Keys to success … or rather … successful keys
A discussion in the OpenQM forum got me thinking about keys. I’d like to share some quick and mostly unedited thoughts with you on the topic. I always wonder if I’ll regret an off-the-cuff posting like this…
Over the years I’ve learned the “prime directive”, that the ID identifies a record as a unique database entity, that’s all. IDs should not contain meaningful application data. While this directive has occasional exceptions, I think most MV developers regard the exception as the rule, and because this frequently leads to problems I think personal practices need to be more thoroughly considered.

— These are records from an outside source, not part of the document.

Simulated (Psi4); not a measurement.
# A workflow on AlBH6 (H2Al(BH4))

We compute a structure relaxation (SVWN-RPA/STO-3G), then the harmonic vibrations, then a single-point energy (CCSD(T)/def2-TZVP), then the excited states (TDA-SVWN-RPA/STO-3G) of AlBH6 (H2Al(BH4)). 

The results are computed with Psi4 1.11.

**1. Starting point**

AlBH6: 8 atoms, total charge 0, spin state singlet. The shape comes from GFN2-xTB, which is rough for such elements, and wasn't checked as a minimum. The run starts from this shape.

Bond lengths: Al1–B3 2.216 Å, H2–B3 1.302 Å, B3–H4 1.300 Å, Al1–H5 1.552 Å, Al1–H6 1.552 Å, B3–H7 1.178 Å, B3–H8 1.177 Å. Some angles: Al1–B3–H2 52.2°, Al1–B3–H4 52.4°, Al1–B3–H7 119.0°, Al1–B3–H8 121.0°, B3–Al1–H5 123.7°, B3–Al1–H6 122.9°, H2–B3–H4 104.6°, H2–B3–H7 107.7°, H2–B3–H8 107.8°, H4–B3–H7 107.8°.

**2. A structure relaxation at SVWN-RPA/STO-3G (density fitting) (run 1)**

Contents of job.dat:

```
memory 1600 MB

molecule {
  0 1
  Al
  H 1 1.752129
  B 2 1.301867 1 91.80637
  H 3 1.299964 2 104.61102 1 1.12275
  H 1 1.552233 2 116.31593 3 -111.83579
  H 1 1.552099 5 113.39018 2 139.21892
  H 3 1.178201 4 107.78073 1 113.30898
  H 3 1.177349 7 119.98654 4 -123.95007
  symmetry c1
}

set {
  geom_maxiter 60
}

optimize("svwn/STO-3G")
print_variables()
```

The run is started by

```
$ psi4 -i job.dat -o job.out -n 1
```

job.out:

The following are examples of common scenarios. I’m sure many of my colleagues would argue with each example. But there are no absolutes, and development based on an assumption of absolutes will absolutely lead to problems. I’m just trying to demonstrate how very common key mechanisms can be problematic, and I’m encouraging you to think more about these mechanisms before building an application around them.
A customer or vendor number should generally be a unique numeric sequence. If it includes chars that visually relate to the client’s name, phone number, location, or anything else, the key will need to change if and when any of that data changes – or when two entities happen to share the same key qualifiers. USA Social Security Number and Driver’s License ID can also change despite insistence to the contrary in initial development.
ID’s should not be limited to N digits or based on a hardcoded leading digit.
Example: NEW.ID=”100000″+(NEXT.ID)
I’ve had to do a major app update to accommodate more orders, invoices, customers, etc. A key like that embeds “meaningful” significance to the ID, as in “the ID is defined as the digit 1 followed by a number”. That violates the prime directive.
Same goes for fixed-length fields beginning with a zero: 000002134. Most of us have encountered the issue where some data operation may coerce these keys into a number which then loses the significant digits. Actually, this is why people prepend a digit like “1” as seen above. If the other points above are considered and the key is not defined as being “meaningful” then this scenario can be avoided.
A purely sequential ID isn’t ideal either as it doesn’t allow for efficient hashing. A key creation algorithm should allow for “random” first characters with a table or other mechanism to avoid duplication.
The ID you present to end-users and trading partners doesn’t need to be the actual key for the file. While most of us do this as a matter of course, an invoice number like 0283461934 might be stored in an invoice record like 835273737395. Again, the ID used on documents is meaningful to the data consumer but this data may not be the best choice in the context of a database file key – these are two different concepts.
User-entered data should not be in the key. For example, a customer purchase order number might be mis-keyed or even non-unique amongst a number of trading partners. To combat this many developers use CUST*PO as a key but this may need to be corrected if you get a customer who manually generates their own PO numbers or they do a lot of “verbal” POs. If you follow the prime directive there aren’t any gotcha’s that need to be addressed with later (costly) code updates.
Finally, when it comes to ID=ThisIsMyItem (as seen in the OpenQM discussion), that’s very wrong unless the file itself is an index intended to refer to another unique record or to identify duplicate records. Even then, as we see (in the forum discussion), long keys are problematic, and if you don’t base the key on the application data you don’t have to worry about the possibility that data will mess up your key system. This could also be used for optimistic locking checks. But in that case, it’s probably better to keep a lock table with unique keys and a single attribute with the MD5, then index that file. But don’t use the MD5 as a unique key because there is a chance that it may not be unique depending on the application data used to generate the value. I’m honestly not 100% sure that’s accurate, but “randomly” generated keys always subject us to a potential conflict where generated keys should not. If you simply don’t use the MD5 as a key, you don’t need to worry about key conflicts. You may still need to consider code to resolve a case where the index returns more than one item for a search, but at least that won’t require a revision of the key system.
Well, there ya have it. That’s not scientific but I hope some of these hard-learned lessons will be of use to someone – or at least fodder for a good argument. 🙂